It's standard policy in college basketball for the host team of a tournament to set up a schedule that virtually guarantees victory for the host. So what does it say about the morbid state of Washington State basketball that the Cougars aren't even entered in the tournament that they're hosting?
Actually, the Cougars deserve credit for finding a way to crash the NCAA Division I men's basketball tournament after yet another nightmarish season. The NCAA requires that an area school serve an active role as host of any national championship event, and the WSU athletic department has been integrally involved in bringing this week's first- and second-round games to the Spokane Arena.
The first NCAA men's tournament games ever held in Spokane will pump an estimated $4.2 million into local cash registers. That sum will likely be dwarfed by the long-range benefits resulting from so many tournament guests returning to the Inland Northwest in the future, and from future visits by a portion of the millions of television viewers who are expected to watch the games all across the nation.
"What a great opportunity for Spokane to shine in front of the national media," says Amy Brown, assistant general manager of the Spokane Arena.
"This is about the highest-profile event we've ever done -- certainly in terms of national television coverage," adds Kevin Twohig, general manager of the eight-year-old Arena.
Spokane landed the NCAA men's tournament after two earlier failures during the Arena's infancy.

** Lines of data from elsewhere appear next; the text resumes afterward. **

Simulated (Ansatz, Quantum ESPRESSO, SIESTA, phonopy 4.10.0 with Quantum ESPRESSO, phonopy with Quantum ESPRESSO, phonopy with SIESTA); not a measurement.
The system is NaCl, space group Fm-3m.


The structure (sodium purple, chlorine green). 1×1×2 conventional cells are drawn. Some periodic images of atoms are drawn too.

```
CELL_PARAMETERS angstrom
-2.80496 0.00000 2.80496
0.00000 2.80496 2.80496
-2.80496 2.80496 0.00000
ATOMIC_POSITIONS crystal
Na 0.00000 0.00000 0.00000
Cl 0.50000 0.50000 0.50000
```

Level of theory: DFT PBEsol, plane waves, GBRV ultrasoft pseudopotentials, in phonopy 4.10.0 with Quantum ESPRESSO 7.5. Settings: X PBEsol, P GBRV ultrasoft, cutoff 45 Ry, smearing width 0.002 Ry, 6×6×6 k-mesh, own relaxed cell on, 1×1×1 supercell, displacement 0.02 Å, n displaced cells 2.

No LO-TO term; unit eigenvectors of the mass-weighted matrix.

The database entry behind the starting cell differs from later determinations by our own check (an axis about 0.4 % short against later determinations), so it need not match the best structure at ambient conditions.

"We made our first bid before the building even opened," Twohig says. "[NCAA officials said], 'Look, we don't give bids to any building that's not open.' Then we bid right after the building opened. They looked at us and said, 'We don't feel you're ready yet.'"
The Arena, WSU and the Spokane Regional Sports Commission won over the NCAA by setting attendance records with sellout crowds at the women's volleyball Final Four in 1997. The NCAA awarded the men's tournament games to Spokane in December 1998, and Spokane warmed to the task -- and prepared for this week's event -- by selling out the NCAA women's basketball regional games in 2001.
Now comes the Official, Really, Truly Big Event. All 12,000 tickets, priced at a lofty $165 (good for all games both days), are long gone. It is an exciting and frightening time for all those involved in putting on such a major spectacle on the national sports scene.
"It's getting closer and closer, and I'm getting a little more nervous," says John David Wicker, director of event and facility operations for WSU.
Part of the reason for ragged nerves is the NCAA's demand for perfection.
"They have some interesting rules and regulations," Brown says with a laugh. "Everything they do is based on a reason."
"This is the crown jewel for the NCAA," Wicker points out. "And they treat it as such."
Twohig says the NCAA Host Operations Manual "is about three inches thick." Interestingly, it has no page numbers, just hundreds and hundreds of rules with lots of numbers, periods and whatnot.
"I'd say it's 400 pages," Brown adds.
The manual covers everything from ticket prices to rim testing to souvenir shops to video boards to concessions to logos (the WSU cougar will be prominently displayed on the floor and the officials' table).
"It's very regulated -- very well laid out," Brown says. "I appreciate working with people with high expectations."
Wicker knows about all high expectations, having worked at the 1996 Olympics soccer venue in Athens, Ga.
"That one makes this one look easy," Wicker says.
Still, the arrival of the NCAA men's basketball games in Spokane, almost a decade in the making, has required yet two years of more detailed work. The Arena and WSU will both profit directly and indirectly -- Wicker estimates WSU's net revenue may total $200,000. Twowig is already making plans to bid next fall for more NCAA men's basketball, women's basketball or women's volleyball.
"It's good for the Spokane economy. It's good for the Spokane Arena," Wicker says. "And if we do a good job, hopefully we'll host again."